However, times have changed:

While yes, this is a monumental event for global relations, it is also President Trump’s personal Twitter — his primary means of communication to the world.

From recognizing Israel’s sovereignty in Golan Heights to announcing $200 billion in new tariffs against China, these actions on Twitter have proven time and time again to have major impacts worldwide. In fact, J.P. Morgan even created a ‘Volfefe’ index to track volatility in US bond markets caused by tweets from @realDonaldTrump.

In the iconic televised events like the one where JFK brilliantly declares that yes, we ARE going to the moon, you can clearly see a high school AP Lang teacher’s checklist: What literary devices does he use? How does he present himself to the crowd? What is his ethos? (I apologize if I gave you a flashback)

However, there is one question that is almost never talked about but is all too vital: WHO IS SPEAKING?

Just because it comes from @realDonaldTrump does NOT mean that it is from (yes I’m doing this) the real Donald Trump. Don’t you think it would be important to know who is actually behind the wheel of the world’s most powerful Twitter account? Well, fortunately, there’s a theory.

A popular (conspiracy?) theory on the source of Donald Trump’s tweets is that his more diplomatic tweets are composed by staffers while he personally pens more divisive content. In order to identify who really composes his tweets, we trained several neural networks based on the existing theory.

Before 25 March 2017, tweets from @realDonaldTrump were posted from both and iPhone and an Android device. A popular theory was that Trump’s staffers posted tweets with an iPhone while Trump himself tweeted from his Android. Although Trump switched to an iPhone in 2017, we decided to test this theory out and see if we could determine the source of each tweet based on the text.

Here’s a decent example of two differently labeled tweets:

Twitter for Android
Twitter for iPhone

Quite the contrast isn’t it?

What we did

Screenshot of the Trump Twitter Archive

In order to classify tweets as staff-tweeted or Trump-tweeted, we used a catalogue of tweets archived by the Trump Twitter Archive and separated them into two sets, pre- and post- March 2017. Within the pre-March 2017 set, we filtered out tweets that were posted from other sources like Twitter for Web and used the Android and iPhone tweets to build our ground truth dataset.

Here we have a plot of the frequency of tweets based on device type and we find that in general, tweets from an Android device (Trump himself) are less frequent than those from an iPhone (his staff members).

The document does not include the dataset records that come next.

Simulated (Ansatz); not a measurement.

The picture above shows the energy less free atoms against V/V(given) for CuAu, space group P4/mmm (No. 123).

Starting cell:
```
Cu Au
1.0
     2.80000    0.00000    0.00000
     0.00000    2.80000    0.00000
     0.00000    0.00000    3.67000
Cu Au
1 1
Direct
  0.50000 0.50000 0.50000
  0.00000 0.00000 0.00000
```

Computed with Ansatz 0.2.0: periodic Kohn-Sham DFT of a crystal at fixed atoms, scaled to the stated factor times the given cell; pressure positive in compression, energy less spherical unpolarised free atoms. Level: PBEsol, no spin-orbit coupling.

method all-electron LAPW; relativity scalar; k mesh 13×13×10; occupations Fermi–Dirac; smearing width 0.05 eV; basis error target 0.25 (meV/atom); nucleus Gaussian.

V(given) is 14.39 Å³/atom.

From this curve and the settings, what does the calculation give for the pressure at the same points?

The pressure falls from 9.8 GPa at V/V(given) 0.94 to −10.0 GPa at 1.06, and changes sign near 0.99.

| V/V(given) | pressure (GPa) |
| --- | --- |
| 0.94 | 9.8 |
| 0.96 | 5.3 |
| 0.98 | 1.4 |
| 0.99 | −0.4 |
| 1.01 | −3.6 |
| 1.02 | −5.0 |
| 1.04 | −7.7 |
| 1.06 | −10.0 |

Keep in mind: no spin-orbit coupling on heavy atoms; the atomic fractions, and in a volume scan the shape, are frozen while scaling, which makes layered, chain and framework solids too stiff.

Inspecting the distribution plot, we note the big peak around 140 characters from both devices but more so from Androids. This can be attributed to the character limit on tweets — it was kept at 140 characters per tweet since the founding of Twitter in 2007, largely influenced by the 160-character limit for SMS messages. However, since late 2017, the limit was doubled to 280 characters which is evident by the rightmost peak for iPhone tweets in the distribution plot. These two plots speak to the apparent bias in our dataset, heavily skewed towards iPhones with almost three times as many data points as well as a heavier distribution past the old 140-character limit.

Preparing Data

As with any neural network, some preprocessing is in order:

Tokenizing & Formatting

Tokenization maps each word to an index in a dictionary. In order to prepare the data to be passed into the neural network, the tweets are first tokenized using Keras’s Tokenizer module. Once the test and training set are tokenized, we had to decide on a way to keep the input size consistent. We thought that cropping the tweets by a length would cause us to lose data, so we chose to pad the tweets. We chose to pad the input by a length of 65 words since the longest tweet we found was 50 words and we wanted a comfortable margin for future tweets.

Embedding

In order to construct our word embeddings, we found a preprocessed global vector (GloVe) word model on Kaggle. This type of model maps the relationship between two words in a matrix and scores the relationship on a value of -1 to 1. This is a very common method for generating the weights for a word embedding layer. First, we created a dictionary of words that appeared within our dataset, then created an embedding matrix by parsing those words and their embedding values out of the GloVe text file.

Balancing

As seen previously, our data is highly skewed. There are significantly more tweets from iPhones compared to Androids. Training on this skewed dataset runs the risk of a biased model, meaning that the model would over-predict iPhones and still be correct most of the time. Thus, we attempted to tackle this problem by training our model with balanced batches. We did this by using the under sampling technique which takes smaller samples from iPhone tweets and this helps our models make more reliable predictions since it is exposed to a balanced set of training data.

Train/Test Split

After all the data has been scraped into the JSON file, the text and source from each tweet is passed into sklearn’s train_test_split in order to generate a training and validation set.

Modeling

We selected five different architectures to train our dataset on. We first looked at a basic feed forward network to set as a baseline, then looked at four other models that are popular in NLP. This wasn’t done to fine-tune hyperparameters, but rather to explore various popular architectures which could later be expanded into more elaborate and precise models.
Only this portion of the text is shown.